But the new deal comes with a couple of catches. It only applies to customers who order the service online, and it also requires people to subscribe to one of the company's local phone service plans, which start around $10 per month.
AT&T and Verizon Communications have successfully used price cuts over the year to lure customers away from dial-up access onto their broadband services. Last summer, AT&T (then SBC Communications) was the first of the two large phone companies to reduce the price dramatically--to $14.99 for the first year of service. Verizon followed a few months later with a new tier of service offering 768kbps downloads for $14.95 per month.
The price-cutting strategy has worked well for the phone companies, as they have each racked up record levels of new DSL subscribers in the months following the new promotions.
Meanwhile, cable operators have resisted national price cuts on their service. Instead, these companies continue to compete on speed. They also push the value of their service bundles, which include high-speed Internet access, telephony and television.

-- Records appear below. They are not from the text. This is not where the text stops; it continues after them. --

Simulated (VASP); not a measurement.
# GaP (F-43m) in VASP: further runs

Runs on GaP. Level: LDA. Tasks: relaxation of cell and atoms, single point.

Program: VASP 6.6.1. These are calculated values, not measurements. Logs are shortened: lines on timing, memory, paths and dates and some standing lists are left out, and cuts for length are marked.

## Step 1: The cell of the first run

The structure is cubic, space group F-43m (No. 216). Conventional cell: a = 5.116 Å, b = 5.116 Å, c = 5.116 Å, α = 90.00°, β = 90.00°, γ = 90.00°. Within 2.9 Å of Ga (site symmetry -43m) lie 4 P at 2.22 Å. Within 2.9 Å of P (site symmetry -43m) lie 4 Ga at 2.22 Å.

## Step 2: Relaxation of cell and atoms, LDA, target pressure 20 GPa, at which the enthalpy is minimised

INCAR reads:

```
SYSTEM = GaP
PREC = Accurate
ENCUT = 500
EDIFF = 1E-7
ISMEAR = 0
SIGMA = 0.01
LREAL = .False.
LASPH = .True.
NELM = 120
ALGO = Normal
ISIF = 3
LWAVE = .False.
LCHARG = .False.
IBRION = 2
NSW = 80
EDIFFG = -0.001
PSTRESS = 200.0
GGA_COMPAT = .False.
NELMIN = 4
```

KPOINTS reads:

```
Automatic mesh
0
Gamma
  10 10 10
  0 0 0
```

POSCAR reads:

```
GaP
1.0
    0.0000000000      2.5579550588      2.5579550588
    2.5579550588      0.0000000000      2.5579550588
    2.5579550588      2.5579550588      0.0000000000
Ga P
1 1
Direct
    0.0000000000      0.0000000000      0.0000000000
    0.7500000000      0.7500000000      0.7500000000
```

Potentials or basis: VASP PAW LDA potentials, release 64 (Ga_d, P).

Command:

The phone companies are slowly assembling their own service bundle to compete with the cable operators. Verizon is using its new Fios, a fiber-to-the-home network, to offer its TV service, which is already up and running in several communities in Texas, Florida and Virginia.
AT&T, which is using a combination of fiber and VDSL technology to increase broadband speeds, is testing its TV service in Texas. It plans to roll out the service more widely later in the year.
Cable operators have responded to the phone companies' threats with some limited price cuts or supercharged broadband speeds, especially in areas where Verizon's Fios competes.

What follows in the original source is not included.